One of the more noticeable and most important recommendations of these regulations is record-keeping. For example, Sarbanes-Oxley recommends that all companies "maintain financial records for seven years." In order to ensure the accuracy of corporate financial and business information, this recommendation also pertains to records that are used to "audit unauthorized access, misuse and fraud." Other regulations such as HIPAA also recommend keeping records for up to six years.
Altered log data prohibits court admissibility
The integrity of information is crucial when submitting evidence to the court. Just like crime-scene evidence, which prosecutors must prove hasn't been tampered with, electronic data submitted to the court must adhere to the same stringent requirements. As such, log data generated by the IT infrastructure also has to be archived in its original and unaltered format.
Reports generated from the logs are usually insufficient to convince the other side (defense or prosecution) that they haven't been tampered with. Lawyers from either side may question the accuracy of the reports and will want to perform their own analyses. For example, if you claim that someone has sent out data from the Sarbanes-Oxley-related financial servers, how do you substantiate that claim? Tampered data can't be used as evidence to prove your claim. In these scenarios, unaltered logs have to be provided.

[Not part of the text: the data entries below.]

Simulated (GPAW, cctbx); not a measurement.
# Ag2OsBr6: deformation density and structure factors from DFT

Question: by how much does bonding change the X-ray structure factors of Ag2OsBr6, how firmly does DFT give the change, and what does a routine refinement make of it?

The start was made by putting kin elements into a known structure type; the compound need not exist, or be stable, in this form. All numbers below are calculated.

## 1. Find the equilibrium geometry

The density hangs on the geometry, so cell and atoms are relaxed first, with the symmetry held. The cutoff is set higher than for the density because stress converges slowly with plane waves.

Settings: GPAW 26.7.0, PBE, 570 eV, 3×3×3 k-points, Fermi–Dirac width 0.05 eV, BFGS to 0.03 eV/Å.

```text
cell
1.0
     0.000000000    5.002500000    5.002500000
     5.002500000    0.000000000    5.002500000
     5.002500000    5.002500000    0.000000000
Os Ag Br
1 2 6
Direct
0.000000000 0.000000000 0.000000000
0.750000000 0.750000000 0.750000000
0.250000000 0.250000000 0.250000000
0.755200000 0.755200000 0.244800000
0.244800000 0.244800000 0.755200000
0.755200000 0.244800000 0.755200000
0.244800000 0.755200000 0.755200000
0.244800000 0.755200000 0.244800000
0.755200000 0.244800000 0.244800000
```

In addition to the unaltered logs, evidence may be needed to prove that the logs weren't tampered with. Some companies have chosen to digitally sign the log files collected and then keep the digital signatures at a location separate from the logs. Others have chosen to store logs on WORM (write once, read many) drives such as CD-ROM/DVD-ROM or storage devices such as EMC Corp.'s Centera. Both processes ensure that tampering of logs can be detected or prevented.
Documented collection processes enable trust
But why would the court or the auditors trust the archived unaltered logs? Auditors are always looking to see whether the log data can be tampered with or modified at any point during the collection process.